Thursday, June 7, 2012

Opal: Integrating ticketing versus Integrated fares

Opal has been promised as the solution to Sydney's fare mediocrity.  It is not at all clear that this is correct.  What is entirely possible is that MyZone fare structure will be sold through Opal.  MyZone is not an integrated fare structure, it is a differential fare structure.  Integrated fares would require a mode blind single flag fall system.  IPART (Independent Pricing and Regulatory Tribunal) have been quite vocal against an integrated fare system.  Politicians don't like changing it much either as it leads to either some people suddenly having to pay more, or significantly less fare revenue.

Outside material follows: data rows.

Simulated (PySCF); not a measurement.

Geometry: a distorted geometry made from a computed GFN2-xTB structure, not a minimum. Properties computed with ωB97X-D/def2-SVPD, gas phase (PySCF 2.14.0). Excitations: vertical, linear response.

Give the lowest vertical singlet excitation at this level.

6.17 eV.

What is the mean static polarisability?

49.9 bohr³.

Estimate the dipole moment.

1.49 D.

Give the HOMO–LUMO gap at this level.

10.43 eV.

What Opal will surely be is an integrated ticket, which means a single ticket which can be used on any transport mode i.e. Cityrail/STA bus/private bus/ferry.  This should free users from the need to purchase separate tickets for each mode constantly.  It is not clear whether it will free users from loading certain passes on to the card to obtain the appropriate fare, as applies with Melbourne's myki.

An integrated fare system is the first step in a transformation in Sydney's public transport.  If you are coming from Bondi Beach to the city, you should not need to pay extra to get off the bus at Bondi Junction and get on a train.  Ceasing to discourage these types of transfers would be very beneficial for the efficiency of the system overall.  The train costs the same regardless of how many people use it and has no capacity issues, however if more people use the bus then more buses must be run.  Within STA there are a number of routes and deviations on routes which only exist to remove the need to transfer.

It is possible that, like Brisbane, an integrated fare system would be implemented and the needed restructures to bus routes not occur.  There would still be some benefits in this case.  At least people can escape the George St traffic jam by getting off their morning bus at Newtown and using a train, for example.  These created spaces on the bus can also then be reused on the way to the CBD.

Every other major Australian city has already implemented an integrated fare system, including Canberra.  Adelaide did it in the 1960s.  Auckland is planning to implement it this/next year, and Wellington will likely follow.  Christchurch already has a one free transfer system.

I fear that Sydney is going to be left as the only city in the region without an integrated fare system.

1 comment:

  1. I'm not really sure if you'd call Canberra's transport system integrated. There are numerous issues with cross-border public transport into Queanbeyan (which, as much as they might object to the idea, is functionally part of Canberra) - including the lack of transferable ticket and a different pricing structure for ACT and Qbn buses.